Theatre | Contractions

 

at Chapter Stwdio, Cardiff

Director – Kate Wasserberg

Producer – Iain Goosey

Cast – Catrin Aaron & Sara Lloyd-Gregory

Contractions
Catrin Aaron, Sara Lloyd-Gregory
Photo: Kirsten McTernan

At one of my previous employers the staff took to referring to the Human Resources department as Human Remains, such was its reputation for intimidation and waste. Mike Bartlett’s savage corporate satire Contractions takes that sardonic joke to its terrible conclusion as it details the piecemeal mental and physical destruction of sales executive Emma (Sara Lloyd-Gregory) at the hands of her nameless and officious manager (Catrin Aaron).

The febrile politics of corporations have been frequently explored in works such as David Mamet’s Glengarry Glen Ross and Neil Labute’s film In the Company of Men – but Contractions is a distinctly individual contribution to this growing sub-genre, as it features a cast of two women. Whereas previous corporate dramas have been drenched in a white-collar machismo – which is simultaneously pilloried and glamorised – Bartlett’s play is a scalpel-sharp dissection of a system designed to control and circumscribe the lives of those who dedicate their working life to its daily grind. The audience does not learn what is made or sold by the mysterious corporation because it does not matter, what is being examined here are not the economic transactions of business, but the human cost to those who are compelled to trade some aspect of their individuality in order to be accommodated within the project of late capitalism.

Bartlett has written about finding himself at university asking, ‘Where are the plays that I love about now?’ Contractions is decidedly a play about our contemporary moment, with its themes of surveillance, lack of privacy and workplace alienation. Sara Lloyd-Gregory excels in conveying the unease of being invited in to have a chat with the line-manager and then asked a lot of questions of which the purpose is unclear. Similarly, Catrin Aaron is icily menacing as the Manager, speaking in a detached legalistic language by which she intends to convey impartiality, but which instead betrays her lack of emotional involvement and personal responsibility. Never has the phrase, ‘And how are things?’ seemed so loaded with latent threat.

Both cast members are the highlights of this production, indeed they lend it a degree of emotional intensity that the text oftentimes merely indicates. There is real excitement in watching these two talented actors deploying their considerable stage technique to deliver the frequent repetitions and reiterations of the script with nuance and variety. The final shift from comedy into bleak expressionistic tragedy is handled extremely well, Lloyd-Gregory shines especially brightly in the latter scenes as the professional ‘mask’ of her character slips and we glimpse the pain and madness of the woman beneath.
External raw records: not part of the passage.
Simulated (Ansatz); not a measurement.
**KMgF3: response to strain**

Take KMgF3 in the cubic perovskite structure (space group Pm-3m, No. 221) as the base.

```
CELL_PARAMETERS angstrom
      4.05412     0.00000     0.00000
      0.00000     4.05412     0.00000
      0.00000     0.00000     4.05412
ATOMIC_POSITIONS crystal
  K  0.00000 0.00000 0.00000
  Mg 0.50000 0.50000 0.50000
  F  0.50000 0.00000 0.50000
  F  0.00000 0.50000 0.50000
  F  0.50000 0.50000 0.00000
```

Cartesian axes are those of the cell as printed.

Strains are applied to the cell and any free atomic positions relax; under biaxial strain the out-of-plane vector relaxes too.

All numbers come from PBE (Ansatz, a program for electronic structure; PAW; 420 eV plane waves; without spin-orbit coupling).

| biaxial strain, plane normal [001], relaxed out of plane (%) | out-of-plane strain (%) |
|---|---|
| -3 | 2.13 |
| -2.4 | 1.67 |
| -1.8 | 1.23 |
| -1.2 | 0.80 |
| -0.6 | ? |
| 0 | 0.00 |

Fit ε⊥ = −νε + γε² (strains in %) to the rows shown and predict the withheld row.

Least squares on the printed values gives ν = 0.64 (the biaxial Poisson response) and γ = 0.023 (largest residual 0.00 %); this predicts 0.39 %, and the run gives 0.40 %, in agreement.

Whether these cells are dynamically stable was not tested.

If there is a fault with Contractions, as a play, it is that for most of its fifty-five minute length both characters are presenting each other – and therefore the audience – with a defensive façade behind which they are hiding their true emotions and motivations. This inevitably limits any potential for in-depth emotional engagement with either character, particularly the Manager who does not appear to develop at all over the course of the drama. This deficiency merely prevents this good play from being considered a great one, although it certainly makes for entertaining and challenging satire.

Kate Wasserberg directs the production with clarity and authority. The minimalist set by Max Jones and Ruth Hall concentrates our focus on the assured acting of the cast. The play is structured in short individual scenes that are interspersed by Dyfan Jones’ oppressive soundscape of whirring gears, machine cranks and rending metal, which fill the Chapter Stwdio with a creeping sense of dread. It would be a shame if this adroit production were not able to reach a larger audience beyond this tiny auditorium.

The elliptical rhythms of Bartlett’s dialogue is reflected in the circular structure of Contractions, in which the play’s ending eerily echoes its opening scene. Anyone who has experienced, even to a slight degree, a sense of individual helplessness when caught up in the machinery of a corporate process – be it a merger, relocation or investigation – will understand at once Bartlett’s Kafkaesque depiction of workplace bureaucracy and bullying. The author is well served by a production, and in particular its cast who realise both the comedy and terror of his vision.